We are seeking a highly skilled and experienced Lead Data Engineer to join our data team in the New York City office. The ideal candidate will have a strong background in building scalable data pipelines, managing cloud-based data solutions, and working extensively with Databricks and AWS services. You will play a key role in designing, developing, and maintaining our data infrastructure to support analytics and business intelligence initiatives.
Lead Data Engineer
We will count on you to:
Lead the design and implementation of data ingestion processes from diverse sources into the Databricks Lakehouse platform, ensuring adherence to architectural standards.
Oversee the development, maintenance, and optimization of data models and ETL pipelines supporting the Medallion Architecture (Bronze, Silver, Gold layers) to improve data processing and transformation workflows.

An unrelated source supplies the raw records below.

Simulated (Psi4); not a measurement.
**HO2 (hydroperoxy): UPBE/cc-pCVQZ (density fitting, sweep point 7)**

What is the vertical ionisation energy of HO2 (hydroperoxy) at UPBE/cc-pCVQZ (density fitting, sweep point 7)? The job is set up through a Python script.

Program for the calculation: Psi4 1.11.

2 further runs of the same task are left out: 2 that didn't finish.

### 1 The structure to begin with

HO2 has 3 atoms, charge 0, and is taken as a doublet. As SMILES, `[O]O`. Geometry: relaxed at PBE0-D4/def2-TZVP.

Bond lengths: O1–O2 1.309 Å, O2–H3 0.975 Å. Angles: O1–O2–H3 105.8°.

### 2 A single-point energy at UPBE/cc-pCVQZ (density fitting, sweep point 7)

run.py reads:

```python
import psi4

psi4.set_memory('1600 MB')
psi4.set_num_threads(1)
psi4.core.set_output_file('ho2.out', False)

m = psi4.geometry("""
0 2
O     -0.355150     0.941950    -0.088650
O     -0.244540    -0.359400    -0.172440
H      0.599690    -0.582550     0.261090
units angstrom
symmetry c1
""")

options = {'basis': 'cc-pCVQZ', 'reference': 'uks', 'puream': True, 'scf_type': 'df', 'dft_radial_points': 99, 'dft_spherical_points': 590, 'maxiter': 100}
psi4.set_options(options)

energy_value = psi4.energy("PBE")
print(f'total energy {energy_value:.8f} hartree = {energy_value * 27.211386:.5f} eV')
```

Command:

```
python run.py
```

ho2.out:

Drive data integration, cleansing, and consolidation efforts using Databricks and Delta Lake for version control and data reliability.
Manage data governance policies via Unity Catalog, ensuring secure, compliant, and centralized data access across the organization.
Lead migration of existing ETL processes from Informatica IICS to cloud-based pipelines within Databricks, minimizing disruption and maximizing efficiency.
Collaborate with clients and stakeholders to support architectural design, address technical queries, and provide strategic guidance on Databricks Lakehouse utilization.
Mentor and lead a team of data engineers, fostering a culture of continuous learning, innovation, and best practices.
Stay current with industry trends and emerging technologies in data engineering, especially related to Databricks, cloud solutions, and ETL migration strategies.
Promote data and analytics capabilities to business stakeholders, educating them on leveraging the Medallion Architecture for their analytical needs.
What you need to have:
Bachelor’s or master’s degree in computer science or equivalent.
Proficiency in SQL and experience with enterprise data warehousing technologies such as Databricks and Redshift.
Proven experience designing, developing, and automating data pipelines, with familiarity in version control (Git), CI/CD, and DevOps practices.
Strong analytical, problem-solving, and communication skills, with the ability to translate complex concepts for diverse audiences.
Extensive experience working in enterprise environments with strict data governance, security, and compliance requirements.
Over 10+ years of practical experience with cloud-based data engineering platforms like Databricks, AWS S3, Athena, Glue, or similar.
Demonstrated thought leadership through best practices, standards, and comprehensive documentation of data processes and architectures.
What makes you stand out:
Proficiency in data visualization tools such as Power BI, Tableau, or equivalent.
Experience with agile project delivery and collaborative team environments.
Knowledge of containerization (Docker, Kubernetes) and orchestration tools like Apache Airflow.
Certifications in Databricks and AWS are highly desirable.
Why join our team:
We help you be your best through professional development opportunities, interesting work and supportive leaders.
We foster a vibrant and inclusive culture where you can work with talented colleagues to create new solutions and have impact for colleagues, clients and communities.